Ditalini with Chickpeas and Rosemary Garlic Oil

6 Feb

There a couple of things I learned today while making this recipe. First, I really need to write things down, such as the ingredients needed to make this. In the last three days I have been to the store three times, and none of those times did I buy parsley. Second, I should start saving my pennies and get a real food processor. The one I have is a small three cup one and it had no desire to chop the carrots and celery.


I saw this recipe on the Smitten Kitchen, though her version is a slightly adapted one from the original Bon Appetit recipe. I saw Smitten’s post last week and knew immediately that I wanted to make it. She made hers with white beans but since I already had the garbanzo beans, I decided to to go with the original. Minus the parsley, of course.


Chopped carrots, celery, onion, garlic and red pepper flakes. Since you made your list, you will have some parsley in there too.


The veggies cooking with the tomato paste, water and chick peas.


Once it’s cooked for 15 minutes, purée one cup and add it back in. This will thicken the sauce.


Add the pasta in and stir until sauce coats the pasta.


Heat oil and add garlic and rosemary. Listen to it sizzle!
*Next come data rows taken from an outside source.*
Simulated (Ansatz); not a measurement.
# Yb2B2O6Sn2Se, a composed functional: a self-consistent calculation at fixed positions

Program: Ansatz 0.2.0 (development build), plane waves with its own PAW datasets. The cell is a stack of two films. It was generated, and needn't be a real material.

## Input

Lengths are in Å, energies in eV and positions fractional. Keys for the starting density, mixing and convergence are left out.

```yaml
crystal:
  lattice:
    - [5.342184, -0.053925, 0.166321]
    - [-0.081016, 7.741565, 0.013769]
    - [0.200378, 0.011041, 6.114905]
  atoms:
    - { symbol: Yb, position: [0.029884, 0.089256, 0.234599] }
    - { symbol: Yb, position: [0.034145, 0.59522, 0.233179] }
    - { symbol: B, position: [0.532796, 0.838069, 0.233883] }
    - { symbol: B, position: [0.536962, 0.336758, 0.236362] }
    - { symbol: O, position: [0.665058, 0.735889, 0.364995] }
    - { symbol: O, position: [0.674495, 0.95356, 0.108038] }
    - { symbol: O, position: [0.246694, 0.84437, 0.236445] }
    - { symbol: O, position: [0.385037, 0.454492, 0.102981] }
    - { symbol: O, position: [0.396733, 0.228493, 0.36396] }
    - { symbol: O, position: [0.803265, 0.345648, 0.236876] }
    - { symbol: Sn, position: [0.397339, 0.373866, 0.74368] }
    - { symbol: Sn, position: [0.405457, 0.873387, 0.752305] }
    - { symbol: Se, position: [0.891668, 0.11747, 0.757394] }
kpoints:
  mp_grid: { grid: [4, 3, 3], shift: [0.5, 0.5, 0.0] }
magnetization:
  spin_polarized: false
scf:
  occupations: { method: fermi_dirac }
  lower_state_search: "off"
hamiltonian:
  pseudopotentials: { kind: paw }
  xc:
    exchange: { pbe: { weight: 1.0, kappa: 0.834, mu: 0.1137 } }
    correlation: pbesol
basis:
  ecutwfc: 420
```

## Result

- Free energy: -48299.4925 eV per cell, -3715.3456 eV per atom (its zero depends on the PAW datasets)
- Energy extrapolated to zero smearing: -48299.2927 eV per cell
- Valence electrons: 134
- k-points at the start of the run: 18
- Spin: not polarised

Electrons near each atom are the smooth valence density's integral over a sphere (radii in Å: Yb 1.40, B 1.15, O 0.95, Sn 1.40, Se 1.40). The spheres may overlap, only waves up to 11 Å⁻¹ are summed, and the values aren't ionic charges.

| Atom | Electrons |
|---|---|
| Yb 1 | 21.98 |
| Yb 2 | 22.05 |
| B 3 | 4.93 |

Dilatini with Chickpeas and Garlic and Rosemary Oil

From Bon Appetit and Smitten Kitchen

1 celery stalk, chopped into one inch pieces
1 carrot, chopped into one inch pieces
1 large onion, chopped into one inch pieces
6 cloves garlic, 4 whole and 2 chopped
1/2 cup parsley
1/4 teaspoon red pepper flakes
1/2 cup olive oil, divided
2 cans garbanzo beans, drained and rinsed
2 tablespoons tomato paste
Course salt
1 lb Dilatini pasta
1 tablespoon rosemary, chopped

Place vegetables, garlic and parsley into food processor and pulse to a fine chop.

Heat 1/4 cup oil in large heavy pot. Add vegetables, season with salt and cook until browned, about 8 minutes. Dilute tomato paste in one cup water and add to vegetable mixture, stirring to scrape up any browned bits. Boil, then reduce to a simmer. Cook until liquid is almost evaporated.

Add chickpeas and 2 cups water to sauce. Simmer for 15 minutes. Transfer 1 cup chickpea mixture to food processor and puree until smooth. Add back to pot and cook until thickened.

While sauce is cooking, cook pasta in a pot of salted water until al dente. Drain pasta, reserving 1 1/2 cup pasta water. Raise heat to medium for sauce. Add pasta and 1/2 cup reserved pasta water to sauce, stirring until sauce coats pasta, using additional pasta water, if needed. Season with salt to taste.

In small saucepan, heat 1/4 cup olive oil. Add chopped garlic and rosemary and cook until sizzling stops.

To serve, drizzle olive oil over each serving pasta.

Also, just to note, this makes a lot of pasta! You can half the recipe if there are just two people and probably still have leftovers. I made the whole recipe and with three of us eating, we had at least another three servings leftover.